Carlberg: Special Delivery to the South Carolina General Assembly

Energy Consumers of the Carolinas
February 9, 2021

by Scott Carlberg

Santee Cooper CEO Mark Bonsall sent a letter to the General Assembly in late January announcing Santee Cooper will be in debt until 2055. Although likely not his intent the letter clearly highlights the choice confronting legislators:

Pay off the debt now with a sale.

Or,

Pass on the debt to the next two generations of South Carolinians to pay.

While CEO Bonsall seems easy-going about passing the buck to the next generation, he is also optimistic that however slowly, the debt is being paid down (even though the same day as the letter went to legislators, he was quietly informing the Board of Directors that Santee Cooper may need to borrow another $100 million before year end. Ahem.

If you give the company the benefit of the doubt about a plan to pay down the debt by mid-century, you also have to assume that everything goes right for Santee Cooper to 2055; that the utility’s plans and forecasts won’t run into problems. Consider that. 34 years. There have been no economic disruptions since 1987, right?

This is the same Santee Cooper that repeatedly reported things were just fine with the V.C. Summer nuclear plant. The plant was never finished, but landed Santee Cooper with $4 billion in debt that its direct served and co-op customers will have to pay.

Let’s be clear: If everything goes the way Santee Cooper thinks it will go, and nothing goes wrong, it means someone born today will have their own children in high school by the time the debt is paid. That is Santee Cooper’s best-case scenario.

The problem with Santee Cooper is that its mismanaging culture is so deep that nothing ever goes according to plan. Even the best run utilities face unforeseen circumstances, and the best can manage to rise above it. Poorly managed ones end up billions in debt spanning generations.

Legislators have a second choice, an investor-owned utility selected as “utility of the year” by a respected industry publication, a utility leading the way in energy transformation across the country and that sees a future helping make South Carolina brighter. It can pay off the debt now, all of it, and not 34 years from now.  That means that the high school student of 2055 has a better chance of living in a South Carolina that generates energy from cleaner sources and distributes it through a modernized grid capable of supporting booming industry and economy.

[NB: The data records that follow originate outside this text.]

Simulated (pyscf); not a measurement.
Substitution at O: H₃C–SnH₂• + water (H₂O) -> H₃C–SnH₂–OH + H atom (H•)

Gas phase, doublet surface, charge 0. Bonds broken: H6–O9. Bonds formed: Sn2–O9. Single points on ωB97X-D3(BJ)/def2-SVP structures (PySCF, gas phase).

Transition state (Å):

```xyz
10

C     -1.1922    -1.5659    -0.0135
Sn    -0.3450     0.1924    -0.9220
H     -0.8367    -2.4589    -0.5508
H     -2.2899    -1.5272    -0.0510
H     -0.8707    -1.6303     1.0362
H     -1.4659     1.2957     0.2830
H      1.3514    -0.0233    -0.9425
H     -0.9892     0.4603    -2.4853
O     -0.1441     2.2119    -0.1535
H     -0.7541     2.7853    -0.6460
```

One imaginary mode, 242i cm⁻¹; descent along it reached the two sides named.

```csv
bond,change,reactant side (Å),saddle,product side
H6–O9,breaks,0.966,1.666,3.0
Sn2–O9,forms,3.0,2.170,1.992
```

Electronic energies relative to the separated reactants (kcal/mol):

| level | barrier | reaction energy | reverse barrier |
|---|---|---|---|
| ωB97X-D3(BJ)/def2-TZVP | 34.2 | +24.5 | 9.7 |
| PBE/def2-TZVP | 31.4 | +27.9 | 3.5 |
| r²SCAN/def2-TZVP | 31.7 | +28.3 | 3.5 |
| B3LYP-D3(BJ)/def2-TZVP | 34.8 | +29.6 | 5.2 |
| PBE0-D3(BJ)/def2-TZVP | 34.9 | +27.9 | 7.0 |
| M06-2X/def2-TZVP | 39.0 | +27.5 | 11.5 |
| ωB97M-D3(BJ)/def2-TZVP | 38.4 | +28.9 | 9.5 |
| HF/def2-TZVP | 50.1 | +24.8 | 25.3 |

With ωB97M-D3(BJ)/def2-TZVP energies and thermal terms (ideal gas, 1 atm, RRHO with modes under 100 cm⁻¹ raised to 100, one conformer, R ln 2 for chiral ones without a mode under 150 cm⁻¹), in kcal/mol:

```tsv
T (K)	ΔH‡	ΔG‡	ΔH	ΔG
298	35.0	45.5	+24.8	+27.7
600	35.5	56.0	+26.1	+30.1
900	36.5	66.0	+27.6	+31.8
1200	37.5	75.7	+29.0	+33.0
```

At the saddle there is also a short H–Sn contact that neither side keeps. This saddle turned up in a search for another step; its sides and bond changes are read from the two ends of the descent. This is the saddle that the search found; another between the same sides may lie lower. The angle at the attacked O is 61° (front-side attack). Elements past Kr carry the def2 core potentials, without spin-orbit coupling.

The letter also reflected on the differences in public power and investor-owned utility financing. Public power and investor-owned utility finances are different. The University of California’s Energy Institute at Haas discussed it. “Paying profits to shareholders is also held up as a problem because IOUs must earn higher revenues to make those payments. Well maybe, but non-profit utilities also face a cost of raising capital. They just do it all through selling bonds, and paying interest on them, rather than also selling equity and paying returns to shareholders.”

Relative, as they say. Meeting the rigorous financial examination of investors and federal agencies shows the expertise of a company to manage debt, and assets, too. Such a disciplined regimen would do good things for Santee Cooper.

We can thank CEO Bonsall for the clarity of his letter: The debt can be handled today and give the next generation of South Carolinians something better. Or we can leave them to pay for mistakes. As a grandfather I know the right decision to make.